ASIC has used its 6-monthly release of focus areas to remind preparers of financial reports to provide useful and meaningful information in their reports. To this point ASIC has again confirmed the three broad areas of focus as:

  • accounting policy choices
  • key disclosures
  • accounting estimates (which include impairment testing and asset values).

Further details are outlined in our guidance – ASIC areas of focus: Guide for directors and preparers (PDF 166KB).

The choice of accounting policy can affect reported results. ASIC advised that appropriate selection of accounting policies and disclosure of related assumptions and judgements continue to be areas of focus.

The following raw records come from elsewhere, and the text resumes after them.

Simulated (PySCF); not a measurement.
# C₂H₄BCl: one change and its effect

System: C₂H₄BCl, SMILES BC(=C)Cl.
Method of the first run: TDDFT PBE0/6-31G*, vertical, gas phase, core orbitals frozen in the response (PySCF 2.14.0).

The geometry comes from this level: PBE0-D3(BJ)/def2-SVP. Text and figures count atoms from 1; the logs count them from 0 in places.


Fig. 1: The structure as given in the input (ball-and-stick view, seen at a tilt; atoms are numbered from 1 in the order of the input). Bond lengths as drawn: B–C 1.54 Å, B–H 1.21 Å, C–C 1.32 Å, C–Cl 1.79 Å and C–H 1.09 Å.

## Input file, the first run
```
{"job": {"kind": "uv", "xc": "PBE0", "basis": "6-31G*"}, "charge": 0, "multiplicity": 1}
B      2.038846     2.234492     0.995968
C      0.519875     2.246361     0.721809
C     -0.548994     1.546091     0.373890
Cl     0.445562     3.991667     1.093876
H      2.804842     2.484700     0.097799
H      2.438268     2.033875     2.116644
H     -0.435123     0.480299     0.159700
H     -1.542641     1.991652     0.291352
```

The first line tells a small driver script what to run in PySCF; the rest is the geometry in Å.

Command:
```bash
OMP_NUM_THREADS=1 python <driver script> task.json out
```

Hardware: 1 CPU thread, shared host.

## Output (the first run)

Asset values and related impairment testing is still high on ASIC’s focus list. Not only the disclosures relating to models, assumptions and inputs, but also the bases of these impairment calculations continues to be scrutinised by ASIC.

Enhanced audit reports

Enhanced audit reports for listed entities will be effective for the first time for financial years ending on or after 15 December 2016. Key audit matters included in these enhanced audit reports may relate to areas identified by ASIC as being of focus, such as accounting estimates and significant accounting policy choices. ASIC reminded entities that attention should be paid where these particular focus areas and key audit matters align.

New accounting standards

The three new accounting standards to be implemented over the next two years; being AASB 9 Financial Instruments, AASB 15 Revenue from Contracts with Customers and AASB 16 Leases; are identified as potentially having the most significant impact on financial reporting since the adoption of International Financial Reporting Standards (IFRS) in 2005. Disclosures relating to their impact is of increasing interest to ASIC, particularly as the comparative periods for two of these standards (Financial Instruments and Revenue) commences on 1 January 2017.

ASIC issued a separate media release in mid-December 2016, outlining its expectations with respect to implementation and disclosure of the possible impact of the standards. In particular, ASIC has an expectation of disclosure of quantitative impacts in 31 December 2016 reports where this coincides with the start of the first comparative period that will be affected in a future financial report. ASIC noted that information that there will be no material impact may also be important information for the market.


"Whilst these new standards have a significant impact on the reporting of revenues, financial instrument values and lease arrangements, they can have broader business impacts, for example on systems and processes, and compliance with financial condition requirements. Therefore like ASIC, we urge companies to progress their implementation projects relating to the new standards as a priority.”

Kim Heng
Partner
KPMG Australia’s Department of Professional Practice

Previous priorities remain relevant

As highlighted, there are no significant changes in ASIC’s focus areas for 31 December 2016 from those at 30 June 2016 and 31 December 2015.

The focuses are targeted at listed and other entities of public interest with many stakeholders. ASIC also reviews the financial reports of proprietary companies and unlisted public companies on a reactive basis from complaints and other intelligence. As such, the focus areas should be considered by all entities.